Probably something about Ext groups, no?
I'm cautious, because of examples like this: math.stackexchange.com/questions/3254029/… which is where I'm headed, though I will fall into the gap between the standard hypotheses and the counterexample there.
 
 
1 hour later…
7:57 AM
Kind of hard to follow your train of thought, let me try to rephrase: You're asking whether the cohomology groups of K(G,1) with coefficients in M are torsion, where M is finite, and G is an infinite torsion group? Or are you asking something more general about Serre classes?

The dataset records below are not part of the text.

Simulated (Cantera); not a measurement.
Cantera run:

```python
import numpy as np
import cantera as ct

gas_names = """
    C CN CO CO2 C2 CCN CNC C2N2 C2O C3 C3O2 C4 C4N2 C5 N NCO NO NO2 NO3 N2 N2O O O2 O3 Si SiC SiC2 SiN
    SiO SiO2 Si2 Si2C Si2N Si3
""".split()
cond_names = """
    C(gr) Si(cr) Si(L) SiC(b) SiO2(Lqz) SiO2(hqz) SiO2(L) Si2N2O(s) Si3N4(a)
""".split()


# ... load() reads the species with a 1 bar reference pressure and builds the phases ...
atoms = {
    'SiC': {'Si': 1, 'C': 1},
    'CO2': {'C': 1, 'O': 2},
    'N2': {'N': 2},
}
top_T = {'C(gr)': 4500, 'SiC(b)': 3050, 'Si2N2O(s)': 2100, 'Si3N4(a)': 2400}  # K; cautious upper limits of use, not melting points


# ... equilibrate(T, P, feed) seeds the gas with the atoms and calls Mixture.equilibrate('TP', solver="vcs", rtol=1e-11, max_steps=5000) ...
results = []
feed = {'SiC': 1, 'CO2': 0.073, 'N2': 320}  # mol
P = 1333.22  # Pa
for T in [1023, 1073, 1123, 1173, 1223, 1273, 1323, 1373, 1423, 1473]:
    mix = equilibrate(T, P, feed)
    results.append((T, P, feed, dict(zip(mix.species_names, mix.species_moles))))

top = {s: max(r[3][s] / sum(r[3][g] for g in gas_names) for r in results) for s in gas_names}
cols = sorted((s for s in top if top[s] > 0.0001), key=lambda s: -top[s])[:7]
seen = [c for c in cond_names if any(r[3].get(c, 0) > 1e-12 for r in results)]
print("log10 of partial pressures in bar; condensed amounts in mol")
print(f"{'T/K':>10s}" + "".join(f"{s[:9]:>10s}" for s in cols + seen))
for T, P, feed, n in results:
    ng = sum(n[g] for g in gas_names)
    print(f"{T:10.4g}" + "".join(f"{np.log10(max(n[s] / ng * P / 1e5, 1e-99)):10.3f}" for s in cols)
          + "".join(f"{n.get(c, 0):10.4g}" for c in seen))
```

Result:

The first thing is trivially true, without any conditions on G. H^*(X;M) is always annihilated by the order of M.
 
 
2 hours later…
10:14 AM
I suspected the thing in the last comment, but I was wondering if there is a more general/formal version of this in case I need something more widely applicable
I'm definitely assuming more general local coefficients, and many sources I look at chicken out and just give constant coefficients, else I'd not be so worried that I'm missing something.
 
I don't think the general statement you asked for is correct. For example, take a space Y with homology given by Q in degree 2, and endow it with a C_2 action by -1 on H_2(Y). Take X = Y_{hC_2} (or (Y x EC_2)_{C_2}, if you prefer). Then X has the homology of a point, but H_*(X; Z[C_2]) = H_*(Y;Z), which is Q in degree 2. So this is a counterexample for the Serre class of finitely generated abelian groups.
(sorry, of course X doesn't have the homology of a point, but the homology of BC_2. But this is still finitely generated in each degree, so this is still a counterexample)
 
Weird.
Is it clear where it comes from?
The nontorsion I mean?
Oh, sorry, I was worrying first about local coefficient, but you went and gave a general counterexample for a different Serre class.
 
Well, homology with local coefficients encodes info about homology of all covers. But stuff like the existence of acyclic groups tells you that the homology of a space should be bad at controlling the homology of all its covers
 
That's why I was conscious of extra hypotheses on the coefficients (so, in my example, finite, not just a torsion group)
 
Yeah, if you're just thinking about torsion, then the first argument just works (torsion coefficients give torsion cohomology, without any conditions on the space, and no Serre class argument required)
 
10:45 AM
OK, cool, thanks!
I confess I have started doing spectral sequence calculations for the first time in my life, 11 years post-PhD, so there's a lot going on my head at the moment.
Though I suspect it's not quite as simple as you say, in general. The cohomology |N with the discrete topology, with coefficients in Q/Z is not torsion, since one can take a function in H^0 picking out a sequence of elements with unbounded order.
 
11:09 AM
oh, that's a good point, sorry! Yes, I guess torsion coefficients only imply torsion homology, for cohomology it generally fails... Even with a constant coefficient system. For example, if you have an infinite free abelian group as H_n, by UCT you'll get exactly what you said in H^n with Q/Z-coefficients.
 
Though I would imagine that torsion-with-bounded-order will be ok to follow your argument through, and in particular, in the finite case we are all good!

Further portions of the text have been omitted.